Storyteller Dana Sherry writes about her own journey:

My love affair with Eurasia began in 1989, when chance brought me to a Russian language class on my second day of college. It would lead me to years living in the former Eastern Bloc: in various Russian cities, Warsaw, Budapest, and finally Tbilisi, the capital of Georgia that has become my second home. Along the way, I picked up a variety of languages and a variety of academic degrees, finally completing a Ph.D. in history in 2007, with a focus on Russian rule of the Caucasus and Central Asia.

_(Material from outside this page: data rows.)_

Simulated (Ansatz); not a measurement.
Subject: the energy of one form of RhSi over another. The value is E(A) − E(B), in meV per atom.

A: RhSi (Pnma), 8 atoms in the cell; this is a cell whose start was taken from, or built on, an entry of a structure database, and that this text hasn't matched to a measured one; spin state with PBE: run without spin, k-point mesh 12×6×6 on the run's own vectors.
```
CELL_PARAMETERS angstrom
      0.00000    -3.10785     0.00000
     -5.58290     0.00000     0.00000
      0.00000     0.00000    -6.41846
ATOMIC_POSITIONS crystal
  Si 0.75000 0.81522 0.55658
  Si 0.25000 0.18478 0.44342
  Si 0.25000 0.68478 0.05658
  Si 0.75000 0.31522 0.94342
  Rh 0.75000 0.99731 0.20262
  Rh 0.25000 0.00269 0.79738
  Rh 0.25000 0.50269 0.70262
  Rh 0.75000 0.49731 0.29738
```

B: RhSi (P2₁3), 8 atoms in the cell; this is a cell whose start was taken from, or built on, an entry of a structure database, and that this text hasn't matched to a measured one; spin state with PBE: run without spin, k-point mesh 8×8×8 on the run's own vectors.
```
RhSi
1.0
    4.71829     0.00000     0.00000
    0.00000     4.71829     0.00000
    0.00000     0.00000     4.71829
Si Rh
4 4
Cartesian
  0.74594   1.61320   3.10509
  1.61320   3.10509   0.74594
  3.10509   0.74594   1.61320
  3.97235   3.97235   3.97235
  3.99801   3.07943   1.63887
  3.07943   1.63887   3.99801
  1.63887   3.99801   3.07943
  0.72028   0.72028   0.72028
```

I discovered storytelling soon after, when I wandered into a local story swap in 2010. Once again, I was love struck. It took some time to realize that my two passions could come together, and I was extremely fortunate to reconnect with Kazakh anthropologist and culture bearer Alma Kunanbaeva in 2013. With Alma’s blessing, I established the Caravan of Stories, a storytelling program dedicated to the traditional tales of Central Asia, under the auspices of her cultural center, the Silk Road House in Berkeley. Alma has been an incredible mentor to me, sharing her deep personal and scholarly knowledge of Kazakh traditional culture, and I am profoundly indebted to her for opening this world to me and bringing a depth to my understanding of Kazakh folktales that I could never have gained alone. This perspective infuses my performances, and I have also been working with Georgian scholars and culture bearers to understand Georgian tales on a similar level.
Although I am not a bearer of a Central Asian culture, I am a passionate advocate for the importance of seeing traditional stories as expressions of local culture. I believe stories come to life most when we are attentive to the cultural world from which they come, and leave a space for dialogue between traditional values and our own point of view. I strive to tell stories authentically, which means holding awareness of who I am as a person and as a performer, and being as attuned as possible to the cultural world from which the stories came.
The Caravan of Stories has also brought together the local community of traditional storytellers, and I am constantly grateful for and humbled by the generosity with which both local and national tellers have supported us. Who would have thought a series dedicated to the tales of such a distant and overlooked region would last this long or achieve such success: Over the last two years, our stories-and-music concerts have typically drawn a hundred people, a far cry from the four who came to our first evening concert (and that includes my own two children!).
Music and stories flow together beautifully, and music inspires me to seek the transcendental aspects of the stories I tell. WomenSing's songs of “Tales from the Caravan” shed beautiful light on the migrant experience, moving from longing to joy to love, emotions that we all experience and bringing them into sharp relief. Listening to them, I hear echoes of Rumi’s words, “We have fallen into the place, where everything is music.”